Output Data

The output from a labeling job is placed in the location that you specified in the console or in the call to the CreateLabelingJob operation.

Each line in the output data file is identical to the manifest file with the addition of an attribute and value for the label assigned to the input object. The attribute name for the value is defined in the console or in the call to the CreateLabelingJob operation. You can’t use -metadata in the label attribute name. If you are running a semantic segmentation job, the label attribute must end with -ref. For any other type of job, the attribute name can’t end with -ref.

The output of the labeling job is the value of the key/value pair with the label. The label and the value overwrites any existing JSON data in the input file with the new value.

For example, the following is the output from an image classification labeling job where the input data files were stored in an Amazon S3 bucket and the label attribute name was defined as “sport”. In this example the JSON object is formatted for readability, in the actual output file the JSON object is on a single line. For more information about the data format, see JSON Lines.

{
    "source-ref": "S3 bucket location",
    "sport":0,
    "sport-metadata": 
    {
        "class-name": "football",
        "confidence": 0.8,
        "type":"groundtruth/image-classification",
        "job-name": "identify-sport",
        "human-annotated": "yes",
        "creation-date": "2018-10-18T22:18:13.527256"
    }
}

The value of the label can be any valid JSON. In this case the label’s value is the index of the class in the classification list. Other job types, such as bounding box, have more complex values.

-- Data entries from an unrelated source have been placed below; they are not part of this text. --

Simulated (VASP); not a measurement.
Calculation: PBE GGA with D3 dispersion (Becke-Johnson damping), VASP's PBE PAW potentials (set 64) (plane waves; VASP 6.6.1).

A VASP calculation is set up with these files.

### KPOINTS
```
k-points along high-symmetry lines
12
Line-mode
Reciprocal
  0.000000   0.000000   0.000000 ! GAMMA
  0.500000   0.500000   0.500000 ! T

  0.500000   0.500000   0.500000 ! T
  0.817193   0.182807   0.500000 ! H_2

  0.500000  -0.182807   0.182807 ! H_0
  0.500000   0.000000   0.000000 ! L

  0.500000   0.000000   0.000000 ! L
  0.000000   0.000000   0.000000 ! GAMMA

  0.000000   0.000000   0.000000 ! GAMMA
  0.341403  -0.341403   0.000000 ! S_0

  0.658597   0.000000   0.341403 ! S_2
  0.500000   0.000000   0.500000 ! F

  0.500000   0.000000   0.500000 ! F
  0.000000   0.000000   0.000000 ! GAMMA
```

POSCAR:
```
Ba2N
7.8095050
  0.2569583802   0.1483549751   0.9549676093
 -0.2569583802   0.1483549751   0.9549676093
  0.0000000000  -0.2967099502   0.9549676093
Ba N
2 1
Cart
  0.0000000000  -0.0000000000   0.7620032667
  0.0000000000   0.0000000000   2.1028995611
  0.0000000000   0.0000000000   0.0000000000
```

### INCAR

Any key-value pair in the input manifest file other than the label attribute is unchanged in the output file. You can use this to pass data to your application.

The output from a labeling job can be used as the input to another labeling job. You can use this when you are chaining together labeling jobs. For example, you can send one labeling job to determine the sport that is being played. Then you send another using the same data to determine if the sport is being played indoors or outdoors. By using the output data from the first job as the manifest for the second job, you can consolidate the results of the two jobs into one output file for easier processing by your applications.

The output data file is written to the output location periodically while the job is in progress. These intermediate files contain one line for each line in the manifest file. If an object is labeled, the label is included, if the object has not been labeled it is written to the intermediate output file identically to the manifest file.

Ground Truth creates several directories in your Amazon S3 output path. These directories contain the results of your labeling job and other artifacts of the job. The top-level directory for a labeling job is given the same name as your labeling job, the output directories are placed beneath it. For example, if you named your labeling job find-people you output would be in the following directories:

s3://bucket/find-people/activelearning
s3://bucket/find-people/annotations                
s3://bucket/find-people/inference
s3://bucket/find-people/manifests
s3://bucket/find-people/training

Each directories contain the following output:

The activelearning directory is only present when you are using automated data labeling. It contains the input and output validation set for automated data labeling, and the input and output folder for automatically labeled data.

The annotations directory contains all of the annotations made by the workforce. These are the responses from individual workers that have not been consolidated into a single label for the data object.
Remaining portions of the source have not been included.